The governments of Canada, New Brunswick and Prince Edward Island will be allowed to speak at the Nova Scotia Court of Appeal case on who must pay to repair the Chignecto Isthmus. But independent MLA Elizabeth Smith-McCrossin has to sit the matter out.
This summer, the Nova Scotia government asked the court to rule on a constitutional question: who must pay to shore up infrastructure on the isthmus, which is vulnerable to catastrophic flooding?
The work is estimated to cost hundreds of millions of dollars. A 2022 report commissioned by Nova Scotia, New Brunswick and Ottawa offered three blueprints ranging in price from $189 million to $300 million. More recently, New Brunswick received an estimate that suggests the costs could reach $650 million.
The governments of Nova Scotia and New Brunswick want Ottawa to foot the entire bill, while Ottawa wants a cost-sharing deal.
The other Maritime provinces, Ottawa and Smith-McCrossin — whose riding, Cumberland, includes the Isthmus — all applied for intervenor status in the case. Justice David Farrar considered their bids at a hearing Thursday morning.
Before making a ruling, Farrar asked the legal team for Nova Scotia's attorney general for its opinion on each of the possible intervenors.
Other parties rejected MLA's application
Lawyer Jeremy Smith said the province consented to the intervention of each of the other governments, but didn't think Smith-McCrossin's position on the matter was distinct from that of the provincial governments.
Lawyers for Ottawa, New Brunswick and P.E.I. each echoed Smith, saying they doubted Smith-McCrossin's presence as an intervenor would add to the proceedings.
Independent Nova Scotia MLA for Cumberland, Elizabeth Smith-McCrossin, standing outside chambers for the Nova Scotia Court of Appeal on Thursday, Sept. 21, 2023. (Galen McRae/CBC)
At the end of the brief hearing, Farrar decided to let the three governments join the case as intervenors, but he rejected Smith-McCrossin's application.
"It's not necessary to make the determination that this court needs to make on the constitutional question," he said of Smith-McCrossin's participation in the case.
Worried about delays
Smith-McCrossin said she was disappointed but respected the decision.
"The people that live on or near the Chignecto Isthmus have very real concerns: flooding, the risk to their lives and property. And I wanted to ensure that the people there are truly represented in this case," she said in an interview following the hearing.
The Chignecto Isthmus connects Nova Scotia with the rest of Canada. (CBC News)

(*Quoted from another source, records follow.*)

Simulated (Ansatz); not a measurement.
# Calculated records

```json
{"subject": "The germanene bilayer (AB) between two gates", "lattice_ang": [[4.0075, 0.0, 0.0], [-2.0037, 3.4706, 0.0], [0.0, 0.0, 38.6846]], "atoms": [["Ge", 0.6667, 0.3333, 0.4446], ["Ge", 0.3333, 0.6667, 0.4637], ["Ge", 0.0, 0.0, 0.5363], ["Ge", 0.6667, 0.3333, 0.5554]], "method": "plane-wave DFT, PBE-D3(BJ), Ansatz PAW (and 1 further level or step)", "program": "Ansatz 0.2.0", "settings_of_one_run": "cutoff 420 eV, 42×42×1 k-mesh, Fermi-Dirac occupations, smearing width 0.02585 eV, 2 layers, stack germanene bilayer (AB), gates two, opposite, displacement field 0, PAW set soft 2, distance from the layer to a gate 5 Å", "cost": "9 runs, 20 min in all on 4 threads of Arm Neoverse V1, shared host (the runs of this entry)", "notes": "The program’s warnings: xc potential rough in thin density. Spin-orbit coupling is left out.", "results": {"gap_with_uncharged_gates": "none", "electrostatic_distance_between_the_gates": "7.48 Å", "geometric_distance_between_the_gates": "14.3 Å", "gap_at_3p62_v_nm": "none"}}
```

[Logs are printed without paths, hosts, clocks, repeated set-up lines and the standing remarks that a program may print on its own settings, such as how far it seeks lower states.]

She said her constituents are worried the court proceedings could drag on, delaying the start of work to repair the centuries-old dikes that hold back the ocean tides.
"We can't afford any delays in getting the dikes raised and getting the work done. This work should have started years ago, to be honest."
The critical transportation corridor is becoming increasingly vulnerable to flooding as the condition of the aging dikes continues to decline, and extreme weather events increase in frequency due to climate change.